Saturday, March 20, 2010
Underpromotion
Diagram and game credit: Tim Krabbe's Chess Curiosities web site, "Practical underpromotion" section.
In the above game, Stahlberg - Czerniak, Buenos Aires 1941, Black is clearly lost. However, he hopes for a trap: If 51. g8=Q, then 51. ... Re2+, etc. -- and White cannot take the marauding, checking rook without stalemating Black, at least for a while.
So Stahlberg played 51. g8=R and Czerniak resigned -- a rare case of real-life underpromotion in a masters' game.
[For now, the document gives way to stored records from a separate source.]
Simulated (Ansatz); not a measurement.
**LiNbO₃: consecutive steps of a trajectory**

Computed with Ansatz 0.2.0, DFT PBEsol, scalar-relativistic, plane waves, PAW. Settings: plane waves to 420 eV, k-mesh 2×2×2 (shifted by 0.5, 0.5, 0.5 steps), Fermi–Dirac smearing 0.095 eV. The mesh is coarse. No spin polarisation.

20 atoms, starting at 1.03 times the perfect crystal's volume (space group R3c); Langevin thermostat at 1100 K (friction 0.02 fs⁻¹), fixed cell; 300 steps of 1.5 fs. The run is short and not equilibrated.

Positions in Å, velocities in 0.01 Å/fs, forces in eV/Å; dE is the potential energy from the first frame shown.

It is no shame, of course, losing to the great Gideon Stahlberg. I am putting this game here not to show Czerniak lost games, too, but to show how much fighting spirit he had: two pawns down, against a great master at the height of his career, Czerniak will still not resign until he sets at least one last clever trap. But it also shows Czerniak's respect for his opponent: once his last chance was gone, he did, in fact, resign immediately.
In lost positions, Czerniak would play on -- as long as there was a chance of saving the game. He would not play on just for spite in hopeless positions, however, in a serious game, merely hoping for a blunder by the opponent.
To fear nobody, but respect everybody, was Czerniak's way of playing chess.